Monday, 16 January 2012

Downgrade. Euro.


One should always be prepared for a hefty surprise in these markets. Suddenly I find myself agreeing with S&P! In the explanation for the downgrade of France the following gem is hidden:

“The outcomes from the EU summit on Dec. 9, 2011, and subsequent statements from policymakers lead us to believe that the agreement reached has not produced a breakthrough of sufficient size and scope to fully address the eurozone's financial problems. (...)  We also believe that the agreement is predicated on only a partial recognition of the source of the crisis: that the current financial turmoil stems primarily from fiscal profligacy at the periphery of the eurozone. In our view, however, the financial problems facing the eurozone are as much a consequence of rising external imbalances and divergences in competitiveness between the eurozone's core and the so-called "periphery." As such, we believe that a reform process based on a pillar of fiscal austerity alone risks becoming self-defeating, as domestic demand falls in line with consumers' rising concerns about job security and disposable incomes, eroding national tax revenues.” (My emphasis).
Also very useful to read how S&P are justifying their broad sweep.Somebody have been reading up on their Kindleberger and the history of the crisis in 1929-32.
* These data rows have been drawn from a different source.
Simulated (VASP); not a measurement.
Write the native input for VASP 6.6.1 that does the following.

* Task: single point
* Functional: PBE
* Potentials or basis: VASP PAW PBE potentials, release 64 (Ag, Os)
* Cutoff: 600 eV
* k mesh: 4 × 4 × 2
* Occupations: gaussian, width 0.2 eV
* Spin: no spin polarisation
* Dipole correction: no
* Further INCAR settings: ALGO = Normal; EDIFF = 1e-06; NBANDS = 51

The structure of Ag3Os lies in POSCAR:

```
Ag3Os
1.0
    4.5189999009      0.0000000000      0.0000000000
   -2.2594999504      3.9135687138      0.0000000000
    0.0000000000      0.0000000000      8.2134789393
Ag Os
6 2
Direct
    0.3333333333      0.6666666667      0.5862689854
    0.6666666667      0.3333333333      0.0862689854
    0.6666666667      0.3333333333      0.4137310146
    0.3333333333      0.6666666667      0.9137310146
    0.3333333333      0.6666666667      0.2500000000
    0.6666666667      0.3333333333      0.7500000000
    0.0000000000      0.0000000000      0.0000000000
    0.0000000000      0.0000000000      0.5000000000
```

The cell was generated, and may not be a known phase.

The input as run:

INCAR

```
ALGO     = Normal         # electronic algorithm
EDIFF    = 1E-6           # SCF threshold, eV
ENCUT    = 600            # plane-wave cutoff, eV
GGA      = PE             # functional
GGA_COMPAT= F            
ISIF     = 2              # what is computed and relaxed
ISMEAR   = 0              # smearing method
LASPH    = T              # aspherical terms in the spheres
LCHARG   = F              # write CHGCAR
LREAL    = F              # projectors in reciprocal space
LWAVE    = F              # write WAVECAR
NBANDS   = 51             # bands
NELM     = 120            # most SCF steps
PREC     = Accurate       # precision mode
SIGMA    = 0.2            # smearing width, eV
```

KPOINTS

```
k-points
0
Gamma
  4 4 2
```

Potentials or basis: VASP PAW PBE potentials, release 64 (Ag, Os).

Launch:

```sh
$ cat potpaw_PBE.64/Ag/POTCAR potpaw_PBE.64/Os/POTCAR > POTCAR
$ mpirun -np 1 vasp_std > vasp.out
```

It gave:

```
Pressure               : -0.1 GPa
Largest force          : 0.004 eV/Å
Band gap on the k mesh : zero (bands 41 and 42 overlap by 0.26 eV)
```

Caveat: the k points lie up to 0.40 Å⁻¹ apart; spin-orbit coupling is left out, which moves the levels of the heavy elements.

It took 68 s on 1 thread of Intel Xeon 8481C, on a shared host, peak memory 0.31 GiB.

The only question is: what would S&P have done if France (and Germany) had introduced reforms and tax changes to spur domestic demand and had offered long-term loan programs to Greece and Portugal to help productivity development. Or if Italy had embarked on a long, slow reform program to set free the country from decades of bad management of the laws?

Probably they would have downgraded France and Italy anyway, so in that respect the above quote is just a proof how much of a political institution SP really is. We now wait for the next chapter: The downgrade of Germany. Ultimately it is Germany that has forced a wrong solution upon the rest of the euro 17.

Will it mean anything for France and the 8 other downgraded euro-nations? Too early to tell. But for sure a lot had been priced in already.

More interesting, is this a game-changer? My feeling is that it is not. After all, I cannot remember a rating change that was forward-looking and indicative of any changes that were not already visible to everybody else. But we will be able to see it in the risk appetite in the coming days.


The euro has fortunately weakened further as a result of the ratings. Good for Europe! However, Colleague Frank points out that the number of short positions betting against the euro is at a historical maximum. But I found a piece on Bloomberg that left me puzzled. Who had understood that the reason for the surprising strength of the euro was that it was propped up by the AUD. Silly me! I thought it was the belated reactions on the part of ECB that had caused the euro to remain stronger than the other main currencies. Never too late to learn something new...

Reuters carry an interesting story – and they appear very keen on telling us that it is well-researched: Hedge funds have apparently bought sufficiently many Greek bonds to actually force a default. That would immediately release the payments of CDS according to ISDA rules.